Oklahoma coach Bob Stoops abruptly retires after 18 seasons

SHARE Oklahoma coach Bob Stoops abruptly retires after 18 seasons

Bob Stoops retired last week. (Getty Images)

NORMAN, Okla. (AP) — Oklahoma coach Bob Stoops abruptly announced his retirement Wednesday, a stunning offseason move by the 56-year-old future Hall of Famer who led the Sooners to 10 conference championships and a national title in 18 seasons.

Stoops was the longest-tenured active coach in major college football, taking the job at Oklahoma a day before Kirk Ferentz started at Iowa. Stoops was 190-48 (.798) at Oklahoma — his only college head-coaching job — giving him more victories than Sooners coaching greats Barry Switzer (157) and Bud Wilkinson (145).

“I understand there has been some speculation about my health,” Stoops said in a statement issued two hours before a campus news conference. “My health was not the deciding factor in this decision and I’ve had no incidents that would prevent me from coaching. I feel the timing is perfect to hand over the reins.”

There is a Chicago connection.

Stoops and his wife own two Gold Coast homes; the second, a row house, was purchased in April.While some might try to link that Chicago connection to a potential future Bears job opening — John Fox is under pressure to improve in his third season — it’s possible Stoops is intent on leaving the game for good.

Despite their intense demeanor, the Stoops brothers — Mike is the former head coach at Arizona and Mark is the Kentucky head coach — have long been aware of the stresses of coaching.

Their father, Ron Sr., was the head coach at Youngstown, Ohio, powerhouse Cardinal Mooney. At age 54, he felt chest pains during a Cardinal Mooney rivalry game, stayed to watch the rest of the contest from sideline, and died minutes after being placed into an ambulance.

Bob Stoops turns 57 in September.

Offensive coordinator Lincoln Riley, 33, is being promoted to head coach, making him the youngest head coach in FBS. Just last month, Oklahoma gave Riley a three-year contract extension worth $1.3 million per year, making him one of the highest-paid coordinators in the country.

“The time is now because Lincoln Riley will provide a seamless transition as the new head coach, capitalizing on an excellent staff that is already in place and providing familiarity and confidence for our players,” Stoops said. “Now is simply the ideal time for me and our program to make this transition.”

Riley takes over a team that will again be the favorites to win the Big 12 and a College Football Playoff, with a Heisman Trophy finalist in quarterback Baker Mayfield. His first game will be at home against UTEP on Sept. 2. His second game will be at Ohio State.

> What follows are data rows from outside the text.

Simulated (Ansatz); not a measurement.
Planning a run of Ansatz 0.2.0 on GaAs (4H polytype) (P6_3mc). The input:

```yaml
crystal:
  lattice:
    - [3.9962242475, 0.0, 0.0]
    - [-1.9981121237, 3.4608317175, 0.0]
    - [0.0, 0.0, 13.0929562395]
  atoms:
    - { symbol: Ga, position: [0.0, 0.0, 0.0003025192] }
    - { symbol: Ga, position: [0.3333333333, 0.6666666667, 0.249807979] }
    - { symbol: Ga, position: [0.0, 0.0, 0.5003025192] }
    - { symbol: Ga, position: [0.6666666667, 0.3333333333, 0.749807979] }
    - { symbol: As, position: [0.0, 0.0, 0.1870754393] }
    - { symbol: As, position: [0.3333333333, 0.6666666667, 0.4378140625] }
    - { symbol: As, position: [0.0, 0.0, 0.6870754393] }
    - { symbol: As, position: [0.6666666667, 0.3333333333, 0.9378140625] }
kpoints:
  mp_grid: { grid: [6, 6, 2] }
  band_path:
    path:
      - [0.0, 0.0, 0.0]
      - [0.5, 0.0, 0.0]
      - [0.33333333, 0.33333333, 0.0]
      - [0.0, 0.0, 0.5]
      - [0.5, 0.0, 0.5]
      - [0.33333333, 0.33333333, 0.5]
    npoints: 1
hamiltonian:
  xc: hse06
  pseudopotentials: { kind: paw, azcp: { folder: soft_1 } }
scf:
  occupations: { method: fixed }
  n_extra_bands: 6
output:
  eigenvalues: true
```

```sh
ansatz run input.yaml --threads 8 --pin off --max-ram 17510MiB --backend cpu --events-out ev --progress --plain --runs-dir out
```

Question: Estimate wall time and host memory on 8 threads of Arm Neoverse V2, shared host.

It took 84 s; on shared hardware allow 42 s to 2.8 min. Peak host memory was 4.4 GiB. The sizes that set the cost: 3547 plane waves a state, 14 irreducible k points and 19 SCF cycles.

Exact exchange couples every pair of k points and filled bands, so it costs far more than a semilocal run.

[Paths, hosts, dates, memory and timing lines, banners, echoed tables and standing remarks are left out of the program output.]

Stoops was 39 when he left Florida, where he was defensive coordinator under Steve Spurrier, to take over at Oklahoma in 1999. The storied program had struggled for more than a decade to replace Switzer. Stoops quickly returned Oklahoma to national prominence, winning a national championship in his second season with a win over Florida State.

His early success that included three straight victories in major bowls and a five-game winning streak against Texas earned him the nickname “Big Game Bob.”

While Stoops was not able to bring another national championship to Norman, he did lead Oklahoma to three more BCS championship games and a spot in the College Football Playoff two years ago.

Spurrier said the retirement was not a complete shock.

“There is life after coaching and once he decided the time was right, he was going to move on,” Spurrier said. “He wanted to go out at the right time and he feels good about where the program is right now.”

Stoops’ shortcomings in championship games and lack of another national title frustrated some fans. Oklahoma lost consecutive BCS championship games in 2003 and ’04 and dropped another title game in 2008.

Big Game Bob wasn’t delivering the biggest wins, but the program was as consistent a national power as any in the country during his tenure. Only four times in Stoops’ career did the Sooners win less than 10 games, and he never had a losing record.

“Few athletics directors get a coach who better combines success and cohesiveness like Bob Stoops,” Oklahoma athletic director Joe Castiglione, who hired Stoops. “I can’t help but feel somewhat sad today because Bob has been such a constant in my life, and that’s why I am so thankful that he will remain with us. He will continue to do great things for OU.”

Former Sooners cornerback Aaron Colvin, now with the Jacksonville Jaguars in the NFL, took to Instagram to thank Stoops.

“Thank you for giving a skinny broke kid with 3 stars a chance,” he wrote. “I will forever be grateful to the opportunity you gave me.”

The son of a football coach from Youngstown, Ohio, Stoops is one of four brothers who became college football coaches. His father, Ron, died at 54 of a heart attack suffered while coaching a high school game.

Younger brother Mike Stoops is Oklahoma’s defensive coordinator. Another younger brother, Mark, is head coach at Kentucky. Ron Stoops Jr. is an assistant coach at Youngstown State.

“Bob truly represents what is good about college football and the success of his career speaks for itself,” Mark Stoops said. “What he means to me as a brother and a coach is immeasurable.”

Former Texas coach Mack Brown, who was 6-9 against Stoops in the annual “Red River Rivalry” showdown games, wished his old foe the best.

“Bob did a tremendous job turning things around at Oklahoma and putting their program back in national prominence,” Brown said. “Our rivalry game became a focal point of college football every year and was great for both schools, the Big 12 and college football as a whole.”

Bob Stoops and his wife, Carol, have three children. A daughter attends Oklahoma and twin sons are seniors in high school who are potential major college football players.